May 03, 1995|By Karol V. Menzie | Karol V. Menzie,Sun Staff Writer
Washington -- After 34 years, the woman who gave new meaning to the term "TV dinner" is still going strong: still cooking, still teaching, still telling television audiences what good cuisine is and how to put it on their own tables. Julia Child, doyenne of American cooking teachers, has just launched her latest TV series, "In Julia's Kitchen with Master Chefs."
In the series, filmed in the kitchen of Ms. Child's 1880 house in Cambridge, Mass., more than two dozen chefs talk about their culinary passions and, under the hostess' watchful eye, prepare signature dishes for folks at home to replicate.

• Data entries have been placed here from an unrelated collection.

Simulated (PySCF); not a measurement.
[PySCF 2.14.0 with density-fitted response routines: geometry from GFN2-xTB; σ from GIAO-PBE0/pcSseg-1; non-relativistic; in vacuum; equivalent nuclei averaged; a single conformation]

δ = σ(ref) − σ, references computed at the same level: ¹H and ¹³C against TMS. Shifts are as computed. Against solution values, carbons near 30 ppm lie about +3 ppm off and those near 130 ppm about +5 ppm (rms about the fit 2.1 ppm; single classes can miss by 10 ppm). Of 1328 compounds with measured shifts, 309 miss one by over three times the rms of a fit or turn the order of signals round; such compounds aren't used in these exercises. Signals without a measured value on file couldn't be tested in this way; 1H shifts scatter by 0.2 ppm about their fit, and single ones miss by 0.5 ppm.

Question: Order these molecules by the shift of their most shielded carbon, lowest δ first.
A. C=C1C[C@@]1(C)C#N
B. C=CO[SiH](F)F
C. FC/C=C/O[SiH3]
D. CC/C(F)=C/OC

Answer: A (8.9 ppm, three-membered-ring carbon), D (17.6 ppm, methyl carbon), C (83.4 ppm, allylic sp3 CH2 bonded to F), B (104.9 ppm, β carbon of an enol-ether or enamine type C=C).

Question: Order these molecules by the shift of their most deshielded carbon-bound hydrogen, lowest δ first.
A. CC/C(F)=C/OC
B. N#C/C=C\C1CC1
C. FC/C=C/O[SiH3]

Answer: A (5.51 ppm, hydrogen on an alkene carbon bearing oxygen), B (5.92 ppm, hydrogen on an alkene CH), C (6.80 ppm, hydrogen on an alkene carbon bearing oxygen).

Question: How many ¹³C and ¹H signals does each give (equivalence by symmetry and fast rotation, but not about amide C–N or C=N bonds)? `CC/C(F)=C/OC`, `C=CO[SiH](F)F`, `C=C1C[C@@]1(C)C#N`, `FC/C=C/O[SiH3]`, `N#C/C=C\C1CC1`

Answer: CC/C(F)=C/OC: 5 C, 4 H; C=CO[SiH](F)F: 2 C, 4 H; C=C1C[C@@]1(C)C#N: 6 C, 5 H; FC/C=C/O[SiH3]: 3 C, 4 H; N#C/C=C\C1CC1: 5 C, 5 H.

"The point is for us, the home cook, to be able to look at the pros and see what they do and how they do it -- and it's also a window on contemporary professional cooking today," said Ms. Child sitting in her top-floor suite in a Washington hotel on a brilliant spring day.
The series, from A La Carte Productions and Maryland Public Television, is accompanied by a book written by Ms. Child with cookbook author Nancy Verde Barr that gives detailed recipes, plus tips and techniques. (The show airs at 5 p.m. Sundays on MPT; check local listings.)
"The book is written for the serious home cook. In other words, it's all do-able," Ms. Child said. Don't look for six-ingredient, 30-minute preparations, however. "I think chef's recipes are something else," she said, laughing.
"We wanted something much more detailed so the book stands on its own -- you don't have to see the television series. The recipes are detailed, in other words, lo-oong. That's my style, anyway, because I want people to be able to do it, and they need all the details. If they're put off by length, they aren't really cooks. In other words, as we say, 'It ain't for fluffies.'
Cooking as a hobby
"It's for people who really love the mechanics of cooking," she said, "and there are lots of people who do cooking as a hobby."
When it came to choosing chefs, Ms. Child said, "We chose them because we wanted a representative group from around the country. We tried to get as many backgrounds as possible."
And there was more to being on the show than being able to cook. "We had to get people who were really at ease, and could project, and who were really masters of their trade as well as communicators -- because half an hour is a long time if you can't understand what anyone's saying."
All the chosen chefs made their way to Ms. Child's kitchen, where the kitchen table had been banished in favor of a cooking island, where pipes were rigged across the ceiling to carry wires and lights, and where a huge, 2-foot wide aluminum tube snaked through a living room window to the kitchen door to provide air-conditioning on the "set."
The basement was set up as a prep area. While one chef was shooting a program upstairs, another would be downstairs getting ready to shoot the next day.
"This is very definitely a teaching show," Ms. Child said. "My role in the show is to be representing the audience -- 'Turn it this way so I can see it better,' 'Was that 350 degrees?' -- asking the questions presumably that you would want to know if you were watching."
The show is possible because America has finally taken its place in gastronomy, Ms. Child said. "I've had as good meals here as anywhere."
A lament
That that gastronomic pleasure is not embraced everywhere is one of her laments. She's especially critical of people who expand a caution about a particular food into a ban on it: Apple juice (after the alar scare), popcorn, deli sandwiches and Italian food (after attacks by the Center for Science in the Public Interest). She considers such all-or-nothing attitudes "immature thinking.
"I think it's a shame now that we have all these wonderful chefs, and we have tremendous produce and world-class wines, and a segment of our population is afraid to eat it. It's stupid -- not taking an adult point of view. Why should they be so afraid of food, when they have all the information that's there" -- such as federal dietary guidelines that suggest people eat moderate helpings of a great variety of foods, concentrating on grains and legumes, fruits and vegetables, with other foods in moderation as the best route to a healthy life.
The food phobics, she said, "have left out, 'Have a good time.' "
None of this deters Ms. Child, 82, in her pursuit of American culinary excellence. She's already planning her next series, which will be about baking.
"We're going to do a real French bread, brioche, croissants, puff pastry, health bread -- which is not one of my favorites, it tastes like baked hay, too often -- and we're also going to do the bread machine."
And after that? "I'd like very much to do [a show] with Jacques Pepin," she said. "He's a marvelous technician and he has a wonderful sense of taste, and I'd like to see him do something leisurely, maybe just one dish. But I don't have any definite plans."